It’s becoming increasingly clear that Donald Trump will not be the next president of the United States. After a disastrous weekend for the Trump campaign that included a surreal debate performance in which he called for jailing his opponent and denied US intelligence agency assertions that Russia was involved in a series of politically motivated hacks, Secretary Clinton now leads national polls by double digits.
The question now seems to be what comes next. What will become of the vocal, energized minority that has embraced the Trump worldview? What will Trump’s loss mean for America and the world?
On the first question, the answer is simple. With or without Trump the candidate, Trump’s core supporters will continue to play a big role in American politics, perhaps for many years to come. Neither the forces that caused Trump’s rise, nor the core Trump supporters being affected by them, are going anywhere. As the recently released 2016 Chicago Council Survey shows, core Trump supporters have markedly different views on policy—particularly foreign policy related to immigration and trade—than traditional Republican and Democratic voters. And while these opinions are not new and represent a minority view, they are being voiced with an outsized volume and intensity that is sure to receive attention from policymakers.
The second question is harder to answer, as it deals with a potential counterfactual. But if Trump does in fact lose in November, Americans will likely be spared many of the problems that have befallen other Western nations that have embraced nationalist, anti-immigrant stances.
Just consider Britain, post-Brexit referendum. Britain’s economy already appears to be shrinking. Its commercial relationships with other countries are in disarray. It is experiencing an increase in race hate crimes. These are all worrisome trends, to be sure. But an added issue for Britain is its reduced—and perhaps lost—role as a global power. Indeed, Brexit offers a cautionary tale for American voters who would sacrifice national power and prosperity for autonomy.
This week’s reads provide some insight into what happens when a nation turns inward and offer a picture of what America may be avoiding by rejecting the politics of Trump.
Arthur C. Brooks/The New York Times
Two pieces of conventional wisdom about Donald Trump remain largely unchallenged, says Arthur C. Brooks. First, his populist takeover of the Republican Party was shocking and unforeseeable. Second, he revealed realities about the electorate, especially on trade and immigration, around which Republicans must adapt or be left behind. Both are wrong, Brooks says, noting that while political populism often follows economic meltdowns and immigration and trade are lightning rods, the real issue is weak, unevenly shared growth. He suggests conservative reformers focus on education, rewriting financial regulations, and attack special treatments for wealthy and entrenched interests.

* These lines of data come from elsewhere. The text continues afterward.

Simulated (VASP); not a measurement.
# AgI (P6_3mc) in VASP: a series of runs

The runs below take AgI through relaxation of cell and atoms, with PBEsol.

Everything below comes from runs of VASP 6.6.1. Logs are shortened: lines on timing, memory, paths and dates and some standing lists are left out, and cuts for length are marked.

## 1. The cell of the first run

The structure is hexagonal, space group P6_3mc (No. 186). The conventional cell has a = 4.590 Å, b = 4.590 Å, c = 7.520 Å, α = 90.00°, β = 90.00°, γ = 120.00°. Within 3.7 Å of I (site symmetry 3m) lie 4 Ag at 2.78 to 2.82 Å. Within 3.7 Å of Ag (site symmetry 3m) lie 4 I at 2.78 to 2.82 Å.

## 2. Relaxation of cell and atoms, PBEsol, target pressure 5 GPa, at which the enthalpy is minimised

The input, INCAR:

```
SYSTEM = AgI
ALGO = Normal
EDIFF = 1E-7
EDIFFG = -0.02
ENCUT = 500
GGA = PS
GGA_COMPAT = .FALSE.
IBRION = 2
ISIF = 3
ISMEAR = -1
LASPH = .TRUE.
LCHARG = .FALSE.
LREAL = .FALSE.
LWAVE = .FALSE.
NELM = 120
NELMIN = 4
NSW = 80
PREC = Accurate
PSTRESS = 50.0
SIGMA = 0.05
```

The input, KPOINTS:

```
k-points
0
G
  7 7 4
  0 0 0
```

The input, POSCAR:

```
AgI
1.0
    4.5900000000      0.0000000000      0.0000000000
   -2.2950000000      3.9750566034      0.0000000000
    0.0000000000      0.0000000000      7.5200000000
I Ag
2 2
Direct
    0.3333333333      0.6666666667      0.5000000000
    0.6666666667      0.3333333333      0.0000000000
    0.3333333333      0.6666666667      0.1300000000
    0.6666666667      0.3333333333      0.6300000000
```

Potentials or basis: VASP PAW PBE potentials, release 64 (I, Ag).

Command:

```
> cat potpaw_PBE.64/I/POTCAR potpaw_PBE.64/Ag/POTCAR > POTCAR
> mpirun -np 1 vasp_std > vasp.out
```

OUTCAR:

Amanda Taub and Max Fisher/The New York Times
Though presented as putting power in the hands of the people, popular referendums are often intended to legitimize actions leaders have already decided to take, write Max Fisher and Amanda Taub for The New York Times. Political leaders will often reframe the referendum into simplistic, straightforward narratives. The result is that votes become less about the actual policy question than about contests between abstract values or between which narrative voters find more appealing. They also tend to be volatile, turning on unrelated political swings or even the weather. “This isn’t democracy,” says one commentator; “it is Russian roulette for republics.”
Charles Gant/The Guardian
Britain and its European partners are both leaning toward irrationally “hard” Brexit options that would prevent Britain from remaining closely integrated with the continental economies, Charles Gant writes in The Guardian. In the UK, Theresa May wants to restrict the right of EU citizens to work in Britain, but this will preclude it from joining the EU common market. Meanwhile, other EU members worry that if Britain is given special status other countries might ask for equivalent deals. Ultimately, Gant thinks Britons have a weaker bargaining position and are likely overly optimistic about getting what they want.
Peter S. Goodman/The New York Times
Friday’s global run on the British pound made clear that Britain’s vote to exit the European Union has put its commercial relationships with the world on uncertain and potentially perilous ground. Brexiteers had steadfastly maintained the illusion that Britain could have it both ways —retaining access to the European market while controlling immigration. But those hopes are proving false. Some thought Brexit would be reversed, some hoped for a soft Brexit, and some thought Britain’s leaders could strike a good deal. “All of the delusions have run out of material,” said one observer.
Henry Mance/Financial Times
In a defining speech at her first Conservative Party conference this week, Theresa May made it clear that she wants Britain to be radically different after Brexit, an event she signaled could be completed as early as 2019. It seems her calculation is that Britain’s political center is no longer socially or economically liberal, and she is shifting her Conservative party to adopt proposals that drive toward a new center. She puts one foot in the populist UK Independence Party’s camp by bashing the establishment and another in the center-left Labour party’s by decrying business and income inequality.
David E. Sanger and Nicole Perlroth/The New York Times
Now that the White House has formally accused Russia of meddling in the presidential election with cutting-edge cyberattacks and age-old information warfare, formulating the right kind of counterstrike is not very straightforward. President Obama’s options range from the mild—naming and shaming the Russians, as he did recently—to the more severe, like invoking economic sanctions. At its core, the problem that the Obama administration faces is this: Russia’s actions walk the line between harassment and low-level state-versus-state conflict. The question is how to deter future attacks while maintaining escalation dominance.
Theresa May fired the starting gun for what looks likely to be a hard Brexit, writes The Economist, taking Britain out of Europe’s single market. However, looking back at economic developments since the referendum, the magazine demonstrates that Brexit will be a process, not a single event. And that is why it will haunt Mrs. May’s government. Negotiating Brexit and its consequences could take several years, and neither side is ready for the challenge of such complex negotiations.
Gideon Rachman/Financial Times
By announcing she will start the formal negotiations to leave the EU by March 2017, Gideon Rachman says Britain’s prime minister forfeited her leverage in the talks. Upon triggering Article 50 to leave the EU, she has precisely two years to negotiate a new deal with the EU. This leaves Europe the option to simply run the clock down. So why has May been so reckless? She may have bought herself another couple of years in office, Rachman says, but she has also significantly increased the chances that Brexit will cause severe damage to the British economy.